Conducting Research on a Shoestring Budget

By Rod Hemphill

Here’s a trend I’m sure you have noticed: Big retailers and restaurant chains asking you to go online and complete surveys evaluating their customer service and products. Often they provide some nice rewards in the form of coupons or free products.

Too often smaller businesses shun formal research. Management may view it as a time-consuming, expensive process that may not provide a good return on investment. Or they may wish they could do some research, but never get around to it, depending instead on gut-feelings and informal, day-to-day feedback from customers and clients.

It’s true—research isn’t free; someone on staff or a hired consultant has to take the time to do it. But it does not have to be complicated, time-consuming or expensive. It involves taking the time to ask your customers what they like or don’t like about your products and services and evaluating their response. This research can provide huge returns on investment by helping you establish benchmarks, evaluate progress, detect strengths and weaknesses and inform your planning process.

Research on a shoestring budget can work.

Several of us local public relations practitioners have been working pro bono to develop a communications and marketing plan for a local non-profit. It’s our annual service project of the Gainesville Chapter of the Florida Public Relations Association.

We have spent quite a lot of time on the research element of the project. To provide valid counsel, we have to understand how the client’s organization operates, who its clients and customers are and what they value and expect from the organization. Our research will show us what keeps our client’s managers awake at night and enable us to provide a plan that will enhance our client’s standing and prominence in the community while increasing its members’ profitability.
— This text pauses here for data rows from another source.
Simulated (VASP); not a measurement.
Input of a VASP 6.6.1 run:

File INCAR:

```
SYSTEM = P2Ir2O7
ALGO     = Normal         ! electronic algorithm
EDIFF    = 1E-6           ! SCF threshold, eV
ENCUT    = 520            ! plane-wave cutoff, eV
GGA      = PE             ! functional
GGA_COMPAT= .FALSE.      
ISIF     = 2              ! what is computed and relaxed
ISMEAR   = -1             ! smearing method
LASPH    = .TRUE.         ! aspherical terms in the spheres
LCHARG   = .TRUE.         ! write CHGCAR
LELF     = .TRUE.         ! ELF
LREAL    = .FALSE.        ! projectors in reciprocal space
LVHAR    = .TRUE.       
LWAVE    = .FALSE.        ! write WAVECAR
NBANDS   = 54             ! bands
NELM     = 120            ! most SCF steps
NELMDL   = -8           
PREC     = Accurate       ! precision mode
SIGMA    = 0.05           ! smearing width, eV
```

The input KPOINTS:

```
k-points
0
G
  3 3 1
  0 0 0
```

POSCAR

Having virtually no budget, we have had to get creative. Big companies employ consultants to conduct focus groups and polling. We volunteers want similar results, but on a smaller budget. One of our first steps was to conduct a focus group with the client organization’s board of directors and a few select members.

Most formal focus groups take place in dedicated facilities that have audio and video recording capabilities, two-way glass to permit clients’ viewing of the proceedings and experienced moderators. Ours happened on a Saturday afternoon in the open air, under a canopy. Despite the lack of creature comforts, we learned a lot about the dynamics of the board, its members’ concerns and its collective vision. We also polled a representative sample of our client’s customers to collect hard data on why those customers value the client or how they feel things could be improved.

Online services such as Survey Monkey provide an easy way to set up and execute surveys, and even collect and tally results—all for free or for a small subscription, depending on the number of people surveyed. Fortunately, our client’s active presence on Facebook and the customer email addresses collected for the electronic newsletter made it easy to survey a representative sample of customers.

We hope our client will find value in our final plan. We also encourage our client to continue the research process—evaluating its customers’ needs and expectation—just as the big guys do.

When it comes to your business, make sure research doesn’t get pushed to the wish-list. Enlist some of the methods outlined here to better understand your customers and plan accordingly.

 

Rod Hemphill, APR, CPRC, has been a member of the Gainesville Chapter of the Florida Public Relations Association since 1985 and previously served as chapter president. He retired as director of public relations for the Florida Farm Bureau Federation in 2010 and is currently a public information specialist for the Florida Department of Agriculture and Consumer Services Division of Plant Industry, based in Gainesville.